Written by ModernMediaMix
Sunday, May 5th, 2013
The good old soap opera. It has been a pastime for your mothers and grandmothers. If you were anything like me, you were sitting right there at the kitchen table, at the tender age of 9, mystified by the Luke and Laura story. Those were the days! But over the years all of the greats have slowly faded away. “Guiding Light” was cancelled in 2009, “One Life To Live” was cancelled in 2012, “Passions” was cancelled in 2007, “Another World” was cancelled in 1999, and “All My Children” was cancelled in 2011. What happened…and where did we go wrong?
Why have soaps only been able to draw in a fraction of the audience they once did? For starters, more women are going to work now. They are no longer stay-at-home moms and homemakers. In some cases they are the breadwinner for the household, and must put their career as a priority.
Cable is a threat. It offers a variety of viewing options, and consumer’s choices are endless with the DVR, DVD, the Internet, video games all at their fingertips. Soap opera ratings have consistently declined since the 1970’s, and now soaps are considered a genre of the past. Fans are falling out of love with the storylines. These shows are personal to viewers, and once your favorite show is killed off—like a discarded character—who wants to put time and energy into another? It’s just like relationships—they take lots of time to build.
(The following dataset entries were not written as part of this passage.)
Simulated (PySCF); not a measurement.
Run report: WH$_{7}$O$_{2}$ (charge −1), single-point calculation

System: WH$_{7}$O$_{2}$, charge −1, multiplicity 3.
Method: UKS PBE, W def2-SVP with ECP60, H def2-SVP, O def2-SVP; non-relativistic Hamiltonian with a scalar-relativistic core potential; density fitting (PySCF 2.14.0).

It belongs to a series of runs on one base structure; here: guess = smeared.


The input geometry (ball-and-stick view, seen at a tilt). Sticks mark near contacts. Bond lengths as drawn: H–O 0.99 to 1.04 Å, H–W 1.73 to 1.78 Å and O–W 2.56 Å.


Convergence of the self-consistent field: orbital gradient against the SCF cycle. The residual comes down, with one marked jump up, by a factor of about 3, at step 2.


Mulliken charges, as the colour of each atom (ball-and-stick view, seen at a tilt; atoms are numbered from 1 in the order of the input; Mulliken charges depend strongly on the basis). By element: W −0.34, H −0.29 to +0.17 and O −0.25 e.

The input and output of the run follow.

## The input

The focus for soaps has become narrower, and the target audience is now shifting to the young adult women. Producers need a new approach aimed at the boomer audience. They are too concerned with putting out quick fix content that will be sure to spark ratings, instead of taking their time to develop content made to last. And let’s not forget about our fathers and sons. They too should be considered and are an important part of the fan base that needs to be reached.
Ratings are the air that soap operas breathe and these days they’re not breathing much of them. The Nielsen Ratings System is a setup for failure for daytime TV. Daytime TV must be watched on the same day it aired to be counted for their ratings. Primetime TV however can be watched in a 7-day period to be counted. This leaves a big chunk of uncounted viewers, including me.
The executive initiative also needs to change. Studio executives are so concerned with ratings and money that they have lost concentration on what really matters – the story, the characters, and the development of a soap opera. Sets were once live and made the viewer feel personally involved. Now they resemble that of primetime TV shows. The idea is that you have to spend money to make money, and execs have got to cut the quick gimmicks and get back to the basics.
But, don’t shed tears just yet. There may be hope for our beloved soaps after all! Prospect Park – The Online Network, has agreed to take on “All My Children” and “One Life To Live” via onlinenetwork.com. This new soap opera venture is highly dependent on the intensely loyal fan base. The hope is that due to the success of Internet-enabled TVs and iPods, web soaps will exceed expectations. New episodes will premiere this spring on Hulu, Hulu Plus, and iTunes. Fans will be able to stream 30-minute episodes each weekday via their computers, connected TVs, mobile phones and tablets. This service is currently free though Hulu.com and Hulu Plus subscriptions but it is not clear if iTunes will provide free version.
Yes, soaps may not be what they used to but every little effort toward keeping them afloat is a positive step and I for one am excited to see what the future holds for this veteran genre.